Impedance is measured in units called “ohms.” If you don’t know what ohms are, don’t worry. All you have to do is poke the numbers into some simple calculations later on. You may see a suffix “k” or “K” appended after the ohms value on a datasheet. This is important to note! The “k” or “K” means “times 1000” so an impedance of “100K” means 100,000 ohms and that’s the number you would put into your calculations.

**On with the show…**

The first thing we must do is answer a few questions about the signal source and loads:

- Do the Signal Commons on the different loads have to be isolated from each other?
- Does the Signal Common on the voltage source have to be isolated from all loads?
- What is the “minimum load impedance” the signal source can drive (datasheet item)? (Alternately, this could be specified as “maximum output current”).
- What is the “input impedance” of each of the voltage-input loads (datasheet item)?

The first two questions are sometimes difficult to answer, and are application-dependent. If you cannot find concrete answers, you can always assume that every device must have isolated signals. This approach will always work, but it will also cost more money as signal isolator hardware is required.

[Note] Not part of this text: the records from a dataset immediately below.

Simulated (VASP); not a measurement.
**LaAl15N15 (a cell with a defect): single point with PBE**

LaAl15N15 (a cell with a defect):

With regards to question #3, the signal source datasheet may specify a “maximum output current” value instead of “minimum load impedance.” The “maximum output current” will be expressed in units of mA (milliamps). No worries, we can calculate what we need by this equation:

Minimum load impedance = Largest output voltage required/maximum output current

As an example, suppose the signal range of interest is 0-10V and the maximum output current available from the signal source is 2 mA (0.002 amps):

Minimum load impedance = 10V / 0.002 amps = 5000 ohms

**Calculating “equivalent load impedance”**

When connecting voltage loads in parallel, you’ll need to calculate the “equivalent load impedance” of all the loads connected together. There are a couple of ways to do this:

If all load impedances are the same—

Equivalent load impedance = impedance of one load / number of loads

If the load impedances are different –

Equivalent load impedance = 1 / (1/Load1 impedance + 1/Load2 impedance + …)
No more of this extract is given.